Friday, Feb. 09, 1968
Kama Sutra in Slow Motion
THE DANCE
Six years ago, Brooklyn-born Dancer Barbara Weisberger started a small ballet school in an old studio in Philadelphia. Funds at first were scarce; she and her two teaching colleagues paid themselves $20 a month, and at least once the landlord locked them out for nonpayment of rent. Thanks to some timely help from the Ford Foundation, the school grew into the Pennsylvania Ballet. Judging by its performances at Manhattan's City Center last week, it is one of the most promising of the new U.S. dance companies.
Composed of 33 leggy young women and lithe young men (average age: 22), the Pennsylvania company is not yet long on polish but makes up for it with a springlike exuberance and clear delight in dancing. Since Barbara Weisberger is a former pupil of George Balanchine's, it was no surprise that her company bore a stylistic resemblance to the New York City Ballet; the Pennsylvania's repertory includes six stagings of Balanchine-created ballets.
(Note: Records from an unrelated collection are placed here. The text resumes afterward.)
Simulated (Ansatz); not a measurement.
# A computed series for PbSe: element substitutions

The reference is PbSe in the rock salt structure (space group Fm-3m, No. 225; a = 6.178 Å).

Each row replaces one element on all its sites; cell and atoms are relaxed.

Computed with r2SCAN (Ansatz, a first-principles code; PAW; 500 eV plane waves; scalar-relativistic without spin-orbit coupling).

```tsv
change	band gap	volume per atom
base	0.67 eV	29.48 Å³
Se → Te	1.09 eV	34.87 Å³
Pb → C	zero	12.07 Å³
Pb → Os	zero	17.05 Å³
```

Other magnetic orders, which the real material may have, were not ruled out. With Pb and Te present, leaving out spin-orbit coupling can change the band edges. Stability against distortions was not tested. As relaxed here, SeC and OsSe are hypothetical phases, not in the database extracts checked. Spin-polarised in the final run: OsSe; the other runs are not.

On opening night, the Pennsylvanians dared a world premiere--and a difficult one it was. Ceremony, by protean choreographer John Butler, a Martha Graham disciple, is cast in the new mold of dehumanized abstraction that Balanchine recently demonstrated in Metastaseis & Pithoprakta (TIME, Jan. 26). The score for Ceremony, by Polish avant-garde Composer Krzysztof Penderecki, is an aggressive compendium of cacophonies--growlings, twitterings, bongs and clashes, punctuated by police whistles and sirens.
As in Metastaseis, leotard-clad dancers writhe, roll and wrestle around a bare stage against a stark background. But where the Balanchine ballet suggested the physics lab, the permutations of Ceremony smacked of the Kama Sutra in slow motion, as the dancers' bodies were juxtaposed in a complex series of stately tableaux. The maneuvers, however, were less sensual than static--and, accompanied as they were by a chilling, unromantic score, seemed as moving as a set of judo diagrams.